Tuesday 22 July 2014

Maurice Chevalier, 22 Jump Street and old boxing movies - Reviews #191

Hello dear reader. I am on my summer hols, so I finally have time to tack up all these reviews that have been hanging around on my computer for aeons. Lucky you. This is the first of three - yes, three - upcoming updates.



CINEMA: 22 Jump Street (Phil Lord and Chris Miller, 2014) - This sequel to one of the most cheering surprises of the past decade goes the Gremlins 2 route, sacrificing a bit of heart and any minor semblance of reality for a lot of jokes – the overwhelming majority of them extraordinarily good.

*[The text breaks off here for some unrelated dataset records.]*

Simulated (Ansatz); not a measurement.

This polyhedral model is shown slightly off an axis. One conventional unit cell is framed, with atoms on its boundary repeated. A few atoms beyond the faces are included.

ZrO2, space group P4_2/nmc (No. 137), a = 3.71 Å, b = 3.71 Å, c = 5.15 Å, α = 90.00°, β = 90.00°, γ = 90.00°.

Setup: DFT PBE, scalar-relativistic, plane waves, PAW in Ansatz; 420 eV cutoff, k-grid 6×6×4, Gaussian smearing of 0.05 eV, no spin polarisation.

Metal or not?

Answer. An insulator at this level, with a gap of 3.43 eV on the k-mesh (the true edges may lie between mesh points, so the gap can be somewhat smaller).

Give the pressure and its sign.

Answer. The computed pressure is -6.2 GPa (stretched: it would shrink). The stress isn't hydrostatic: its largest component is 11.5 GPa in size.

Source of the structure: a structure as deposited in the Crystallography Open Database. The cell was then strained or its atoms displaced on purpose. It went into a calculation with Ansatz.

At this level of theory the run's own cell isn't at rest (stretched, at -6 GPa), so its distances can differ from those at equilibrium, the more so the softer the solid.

Picking up with a brief recap of the first film (with the addition of an Annie Hall reference that later pays off in considerable style), 22 Jump Street sends undercover cops Channing Tatum and Jonah Hill to college, and pitches them into a hyper-intelligent, deliriously stupid, homoerotically-mannered meta-textual subversion of/homage to the original movie, every bit as clever, idiotic, intensely gay and pop culturally astounding as that sounds.

The gags are simply legion and many surely soon to become legendary, from Hill’s beautiful contention that “it’s so refreshing to have a black victim” to the references to his advancing years, an insanely brilliant trip scene, Tatum losing it entirely outside Ice Cube’s new office (which is like “a big cube of ice”) and a post-credits sequence that’s frankly the last word in post-credits sequences.

It’s nothing new in plot terms, but it also keeps telling you it’s nothing new in plot terms, which is something new. And if the slightly repetitive, bleak and overzealous mirroring of marital breakup that forms its centrepoint is no substitute for the real human emotion at the core of the first film, the prison stuff is basically just revolting, and it has a fair few lulls to accompany its immense sense of invention, it is at least brilliantly, bracingly and blissfully funny.

“Are you going to strangle me with your liver-spotted hands?” (3)

... and I'd rewatched this to prepare myself:



"What kind of bullshit do they say about cov... coviolent bonds in this school?"
21 Jump Street (Phil Lord and Chris Miller, 2012) - One of the nicest surprises - and the funniest films - of the past few years, with the creators of Cloudy, and screenwriter Michael Bacall, sending cops and best buds Jonah Hill and Channing Tatum back to school to bust a drugs ring.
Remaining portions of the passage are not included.